I'm using Geopandas version 0.5.0 and Shapely version 1.7a1.
I can reproduce this problem by using fiona
and shapely
directly, like this:
>>> import fiona
>>> import shapely.geometry
>>> layer = fiona.open('20190530.gpx', layer='tracks')
>>> data = {'type': 'MultiLineString', 'coordinates': layer[0]['geometry']['coordinates']}
>>> shp = shapely.geometry.shape(data)
Traceback (most recent call last):
File "shapely/speedups/_speedups.pyx", line 86, in shapely.speedups._speedups.geos_linestring_from_py
AttributeError: 'list' object has no attribute '__array_interface__'
During handling of the above exception, another exception occurred:
Traceback (most recent call last):
File "<stdin>", line 1, in <module>
File "/home/lars/.local/share/virtualenvs/gps-TT0qNP_P/lib/python3.7/site-packages/shapely/geometry/geo.py", line 42, in shape
return MultiLineString(ob["coordinates"])
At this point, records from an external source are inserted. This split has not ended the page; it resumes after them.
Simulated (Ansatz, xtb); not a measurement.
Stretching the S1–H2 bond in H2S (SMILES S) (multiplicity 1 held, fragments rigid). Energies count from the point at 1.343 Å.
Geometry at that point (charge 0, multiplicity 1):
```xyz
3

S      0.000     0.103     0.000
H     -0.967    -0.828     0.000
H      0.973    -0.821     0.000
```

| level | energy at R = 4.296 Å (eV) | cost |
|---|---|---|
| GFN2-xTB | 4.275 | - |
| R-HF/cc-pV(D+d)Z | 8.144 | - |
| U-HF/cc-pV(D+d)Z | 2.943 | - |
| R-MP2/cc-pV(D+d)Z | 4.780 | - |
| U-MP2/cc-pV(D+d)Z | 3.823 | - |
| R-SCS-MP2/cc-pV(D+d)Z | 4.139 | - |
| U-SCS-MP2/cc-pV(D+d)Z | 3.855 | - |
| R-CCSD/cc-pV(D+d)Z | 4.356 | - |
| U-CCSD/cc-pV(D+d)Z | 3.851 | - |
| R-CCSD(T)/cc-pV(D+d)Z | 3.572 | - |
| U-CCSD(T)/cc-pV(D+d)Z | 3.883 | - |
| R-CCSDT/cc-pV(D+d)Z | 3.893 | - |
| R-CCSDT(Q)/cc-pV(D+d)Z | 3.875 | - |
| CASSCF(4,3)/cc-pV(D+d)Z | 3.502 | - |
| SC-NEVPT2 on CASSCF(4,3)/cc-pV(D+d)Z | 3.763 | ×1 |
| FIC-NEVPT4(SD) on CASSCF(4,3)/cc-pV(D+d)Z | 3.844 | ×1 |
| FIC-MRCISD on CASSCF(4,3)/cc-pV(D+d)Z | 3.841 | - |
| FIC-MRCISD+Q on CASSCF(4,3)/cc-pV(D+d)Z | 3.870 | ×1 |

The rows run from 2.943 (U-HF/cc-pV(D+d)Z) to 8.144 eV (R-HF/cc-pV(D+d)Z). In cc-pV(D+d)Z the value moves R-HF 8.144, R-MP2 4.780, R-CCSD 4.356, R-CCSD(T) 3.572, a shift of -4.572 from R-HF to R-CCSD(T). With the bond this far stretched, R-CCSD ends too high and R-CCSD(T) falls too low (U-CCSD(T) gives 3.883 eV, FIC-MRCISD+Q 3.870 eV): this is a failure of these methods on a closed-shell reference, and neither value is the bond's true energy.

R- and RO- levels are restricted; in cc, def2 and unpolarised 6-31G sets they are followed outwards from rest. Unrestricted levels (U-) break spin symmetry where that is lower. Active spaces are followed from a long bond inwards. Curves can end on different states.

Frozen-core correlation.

File "/home/lars/.local/share/virtualenvs/gps-TT0qNP_P/lib/python3.7/site-packages/shapely/geometry/multilinestring.py", line 52, in __init__
self._geom, self._ndim = geos_multilinestring_from_py(lines)
File "/home/lars/.local/share/virtualenvs/gps-TT0qNP_P/lib/python3.7/site-packages/shapely/geometry/multilinestring.py", line 134, in geos_multilinestring_from_py
geom, ndims = linestring.geos_linestring_from_py(obs[l])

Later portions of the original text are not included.